CD: Brad Mehldau Trio - Seymour Reads the Constitution!

Prolific improvising pianist creates the apotheosis of the piano trio

From Bach to the Beach Boys in three months. Though the right side of 50, pianist and bandleader Brad Mehldau has released 35 albums in over 25 years. In the Nineties, as a twenty-something, he recorded a five-volume series of albums with the title Art of the Trio. Today, he’s probably the best-known improvising pianist after Keith Jarrett. No one can accuse him of a lack of ambition or confidence. On the evidence here, it’s born of a great inspiration and gift. This is sumptuous, collective improvisation of the highest order.

Listening to this album without a track listing, it would require an intense focus to deduce the eclecticism of the source material. As well as three originals, there’s a McCartney, a Brian Wilson song from the unloved Beach Boys’ album Friends, covers of Sam Rivers and Elmo Hope, and a version of Frederick Loewe’s "Almost Like Being in Love", from the musical Brigadoon. So soon after his solo album of Bach improvisations, it seems to be part of Mehldau’s mission to show how almost anything can be mined for jazz.

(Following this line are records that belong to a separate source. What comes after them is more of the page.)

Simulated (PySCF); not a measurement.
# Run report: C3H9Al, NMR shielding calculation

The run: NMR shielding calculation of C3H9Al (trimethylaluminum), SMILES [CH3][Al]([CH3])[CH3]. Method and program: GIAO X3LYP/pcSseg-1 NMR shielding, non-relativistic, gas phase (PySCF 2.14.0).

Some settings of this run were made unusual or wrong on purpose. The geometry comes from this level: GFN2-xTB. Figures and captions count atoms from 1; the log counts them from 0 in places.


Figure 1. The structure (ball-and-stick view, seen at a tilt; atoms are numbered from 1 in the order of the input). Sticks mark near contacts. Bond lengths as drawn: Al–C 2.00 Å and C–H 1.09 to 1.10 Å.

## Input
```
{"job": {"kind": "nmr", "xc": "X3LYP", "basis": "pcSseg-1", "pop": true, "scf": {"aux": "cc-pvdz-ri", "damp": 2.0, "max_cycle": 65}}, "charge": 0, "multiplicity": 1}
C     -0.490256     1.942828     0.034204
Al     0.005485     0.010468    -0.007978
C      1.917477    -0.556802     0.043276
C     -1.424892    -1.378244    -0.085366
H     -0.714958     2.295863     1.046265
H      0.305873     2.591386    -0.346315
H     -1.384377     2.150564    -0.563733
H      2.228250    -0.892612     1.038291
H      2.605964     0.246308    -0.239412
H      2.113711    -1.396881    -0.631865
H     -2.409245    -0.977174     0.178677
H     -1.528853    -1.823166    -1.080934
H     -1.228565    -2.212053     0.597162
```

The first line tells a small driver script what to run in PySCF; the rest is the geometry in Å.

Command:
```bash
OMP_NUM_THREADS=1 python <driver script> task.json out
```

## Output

Mehldau’s stylistic range is astonishing. Within the space of a few bars he will traverse genres and generations. He has the energy and caprice of a Jarrett, but also the sophistication of Ellington, the blues of Silver, the pugnacity of Monk, sometimes all in the same piece. There are hints of classical models, too: not just Bach, but his disciples, like the Shostakovich of the Preludes. Fragments of melody hang in the air, teased by long-term bassist Larry Grenadier’s harmony, and pummelled by drummer Jeff Ballard’s beat, at once elastic and rigorous. Mehldau’s treatments are (no doubt intentionally) contrarian: the Broadway showstopper "Almost Like Being In Love" is frisked with a spiky, frantic energy, while the title track, for all its hints of abstraction, is melodic and bluesy.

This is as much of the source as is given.